Beijing’s response to the recent US moves on semiconductors has been “very reserved,” said Wang Huiyao (王輝耀), founder of the Center for China and Globalization, a policy research group in Beijing.
The new actions unveiled this week — which follow export controls announced in October aimed at preventing China’s access to machines and knowhow to make high-end chips — placed a number of Chinese companies on a so-called Entity List, requiring suppliers to get difficult-to-obtain US government licenses.
Among the most notable firms on that list is emerging chip equipment-maker Shanghai Micro Electronics Equipment Group Co (SMEE, 上海微電子), which could stifle Beijing’s efforts to create next-generation semiconductors. The machines that make the chips are among the most complicated devices produced by humans, and defy reverse engineering, making it difficult for China to develop its own domestic capabilities if it cannot get the equipment elsewhere.
“Having SMEE on the Entity List is a major blow for China’s chip sector,” said former CIA analyst Martijn Rasser, now a senior fellow at the Center for a New American Security.
“It’s the one company that Beijing saw as having potential to produce advanced chipmaking machines, which is essential for China to be a competitive force in the global semiconductor ecosystem,” he said. “Those hopes are now greatly diminished, if not dashed altogether.”
Even if China wins the WTO case, the US can veto any ruling by bringing it to the trade organization’s appellate body.
China’s best option might be to pour money into developing its own high-tech chips. Beijing is preparing to unleash a US$143 billion aid package for its chip industry, but it is not clear how much impact this might have.
“They can invest more, but the issues right now are not really a lack of resources,” Council on Foreign Relations technology analyst Adam Segal said. “It’s these technological chokepoints they are still vulnerable to.”

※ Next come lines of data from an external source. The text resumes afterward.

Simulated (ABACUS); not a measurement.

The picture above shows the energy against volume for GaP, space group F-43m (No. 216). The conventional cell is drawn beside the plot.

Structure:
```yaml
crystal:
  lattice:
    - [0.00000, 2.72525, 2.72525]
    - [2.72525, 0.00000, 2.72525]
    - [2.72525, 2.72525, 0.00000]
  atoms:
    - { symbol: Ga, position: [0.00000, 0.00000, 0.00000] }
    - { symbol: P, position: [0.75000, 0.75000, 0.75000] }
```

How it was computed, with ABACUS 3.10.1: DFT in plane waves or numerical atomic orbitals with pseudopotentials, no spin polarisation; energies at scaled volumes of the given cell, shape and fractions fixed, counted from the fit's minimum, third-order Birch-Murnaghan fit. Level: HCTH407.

There is a risk that unilateral actions could alienate key US partners, Carnegie Endowment for International Peace senior fellow Jon Bateman said.
Beijing has not shown a willingness to leverage its dominance of rare earth minerals or its role as a manufacturing hub because it “has more to lose than to gain,” Bateman said.
“China has a lot of capability to retaliate, but very limited willingness to do so thus far,” he added.